Wonder of Wildlife Museums = excellence

PHOTOS BY GARRY BRANDENBURG — This past week, July 21-23, the Boone and Crockett Club held its 31st Big Game Awards Exhibits and conservation conference at the Bass Pro and Wonders of Wildlife Museums in Springfield, Mo. This was an opportunity to spend quality time at the 350,000 square foot museum complex to learn more about the history of conservation to save species from extinction. All the exhibits, and especially the three year cycle of awards presented by the Boone and Crockett Club, came together to host hundreds of attendees who are members of B&C. The National Collection of Heads and Horns filled one entire exhibit hall, which was a replica of the original Heads and Horns display from the Bronx Zoo of 1906. The multitude of the highest quality exhibits and a fantastic multi-story aquarium were central drawing cards for all the tourists including conference attendees.

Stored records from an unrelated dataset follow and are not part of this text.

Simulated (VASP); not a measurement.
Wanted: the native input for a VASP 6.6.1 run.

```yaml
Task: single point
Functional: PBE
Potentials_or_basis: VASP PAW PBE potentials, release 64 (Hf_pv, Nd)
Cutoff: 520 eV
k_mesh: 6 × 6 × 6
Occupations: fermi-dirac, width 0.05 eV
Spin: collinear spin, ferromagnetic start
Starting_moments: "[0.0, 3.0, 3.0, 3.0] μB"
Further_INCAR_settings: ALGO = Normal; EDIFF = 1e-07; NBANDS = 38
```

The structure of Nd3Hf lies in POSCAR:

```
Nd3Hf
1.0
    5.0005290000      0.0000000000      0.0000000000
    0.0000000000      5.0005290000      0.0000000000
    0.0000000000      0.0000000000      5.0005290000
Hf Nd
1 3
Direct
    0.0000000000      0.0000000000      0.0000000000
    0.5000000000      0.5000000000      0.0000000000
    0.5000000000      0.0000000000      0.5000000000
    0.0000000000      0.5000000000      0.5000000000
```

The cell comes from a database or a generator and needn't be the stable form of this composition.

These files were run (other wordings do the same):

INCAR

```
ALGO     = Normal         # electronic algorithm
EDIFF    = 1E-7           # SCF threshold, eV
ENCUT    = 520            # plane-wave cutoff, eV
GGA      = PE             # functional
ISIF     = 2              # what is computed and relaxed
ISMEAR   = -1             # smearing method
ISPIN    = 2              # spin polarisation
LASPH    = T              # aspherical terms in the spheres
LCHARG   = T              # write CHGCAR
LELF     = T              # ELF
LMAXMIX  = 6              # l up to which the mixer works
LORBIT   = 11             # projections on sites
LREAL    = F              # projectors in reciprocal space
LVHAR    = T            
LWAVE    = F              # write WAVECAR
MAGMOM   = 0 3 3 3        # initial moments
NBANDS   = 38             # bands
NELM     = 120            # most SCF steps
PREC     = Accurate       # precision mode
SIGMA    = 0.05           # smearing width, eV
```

The Wonders of Wildlife Museum and Aquarium certainly lives up to its reputation. From first person reports this scribe has listened to, and numerous advertisements promoting one to see for yourself, a destination of travel to Springfield, Mo., was well worth my time and effort.

All I can say is that the experience of seeing these great conservation stories and exhibits is nothing short of the highest quality natural history displays you can imagine. The road trip from the Marshalltown area to Springfield is about 420 miles, a long but quite doable drive down Highway 65 in Missouri.

I combined my planning to coincide with the 2022 Boone and Crockett Club membership meeting and the 31st Big Game Awards ceremonies. I made extra time available to view each natural history exhibit within the 350,000 square foot facility by arriving one day early.

That idea worked out perfectly as my day one was the day prior to B&C meetings. That allowed me lots of casual time to meander through the hallways of each themed exhibit. Every exhibit was terrific, informative, and superbly displayed in a setting depicting the true-to-life habitats of each and every species. Factual and easily readable display signage helped every reader gain knowledge of what they were looking at.

Johnny Morris, Bass Pro Shops founder, is the person who held his business and close ties to nature and all wildlife as the central theme to help people learn more about the natural world. The store facilities alone are worth the visit, filled with quality merchandise, and interspersed with multiple wildlife exhibits.

The architecture of the store features huge timber frame logs to convey a feeling of always being in a high class backcountry lodge. That atmosphere for all shoppers is a key component to the success of Bass Pro facilities everywhere. Customers in all Bass Pro stores have a keen interest in many outdoor activities, so why not create stores that build on that need, desire and passion to be an outside person?

At Springfield, expansion efforts through the years have included a series of museums adjacent to the main store. And into those exhibits were placed some of the most outstanding wildlife stories, record-setting game animals, and the history of the conservation movement in America that started with people like Theodore Roosevelt, George Bird Grinnell, Charles Sheldon and many others.

These people had visions of what America was, what was in danger of being lost, and they helped devise plans to halt over exploitation of all natural resources. It was not easy, but it worked.

From those humble beginnings came the Boone and Crockett Club formation in 1887. B&C sought for and obtained from hunters a buy-in on the principles of fair chase, sportsmanship and habitat management. Through those early efforts, Yellowstone National Park was established, and so was Glacier National Park and Denali National Park in Alaska.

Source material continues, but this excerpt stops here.